Who would believe such a silly conspiracy? Well…. uhm…. seems like most of the Trump supporters, actually, including Alex Jones. And this dude, Edgar Welch. Who went into the restaurant with an AR-15 that he fired multiple shots from while inside the restaurant, demanding to be taken to the torture dungeon under the restaurant, and refusing to believe there wasn’t one even after he was taken to every single door and opening in the restaurant and shown there was no basement.

Gah, the stupid, it burns, it burns! And it has guns. We are so frickin’ screwed…

In this case, the consequences of violating the 9th Amendment is one very confused moron who will be spending a few months in jail. But there’s a reason why that Commandment is written into the Bible, and into pretty much every other holy book that’s ever been written. Lies have consequences. In this case, the consequences didn’t result in the loss of human life. But that’s this time What about next time?

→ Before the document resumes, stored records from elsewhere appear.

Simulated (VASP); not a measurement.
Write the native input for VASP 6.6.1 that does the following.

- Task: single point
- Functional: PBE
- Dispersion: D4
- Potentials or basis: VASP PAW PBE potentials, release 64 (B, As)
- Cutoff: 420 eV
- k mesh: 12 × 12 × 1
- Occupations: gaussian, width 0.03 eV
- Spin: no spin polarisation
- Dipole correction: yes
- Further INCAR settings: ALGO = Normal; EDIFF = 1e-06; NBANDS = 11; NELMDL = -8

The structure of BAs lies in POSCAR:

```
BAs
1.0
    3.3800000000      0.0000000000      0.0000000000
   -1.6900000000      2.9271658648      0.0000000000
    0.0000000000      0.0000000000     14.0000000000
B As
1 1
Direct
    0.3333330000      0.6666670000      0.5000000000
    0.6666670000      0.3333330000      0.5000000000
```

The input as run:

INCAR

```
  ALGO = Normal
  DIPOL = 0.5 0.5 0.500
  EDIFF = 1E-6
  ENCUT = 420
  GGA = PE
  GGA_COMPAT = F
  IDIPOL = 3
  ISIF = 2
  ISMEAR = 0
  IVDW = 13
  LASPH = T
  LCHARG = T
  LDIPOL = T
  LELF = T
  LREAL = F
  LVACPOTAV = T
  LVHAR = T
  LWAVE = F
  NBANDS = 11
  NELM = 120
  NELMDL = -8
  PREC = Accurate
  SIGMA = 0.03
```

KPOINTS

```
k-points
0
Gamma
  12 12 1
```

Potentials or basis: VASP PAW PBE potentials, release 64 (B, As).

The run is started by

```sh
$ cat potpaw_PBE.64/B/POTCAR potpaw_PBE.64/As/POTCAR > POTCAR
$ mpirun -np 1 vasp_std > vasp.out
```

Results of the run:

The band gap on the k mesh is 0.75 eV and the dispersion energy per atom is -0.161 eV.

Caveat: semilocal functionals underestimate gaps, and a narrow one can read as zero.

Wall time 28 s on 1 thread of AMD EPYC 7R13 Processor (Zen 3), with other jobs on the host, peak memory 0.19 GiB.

People wonder why I get upset about lies and liars. This situation is a perfect example why. Lies have consequences — and in the worst case, those consequences are dead bodies. Somewhere else in the Bible, Jesus notes “the truth shall make you free.” Sometimes the truth isn’t what people want… but in the end, the truth is the only thing that can move you and humanity forward towards freedom and dignity. The truth is worth fighting for — even in these days, when nobody wants to know it.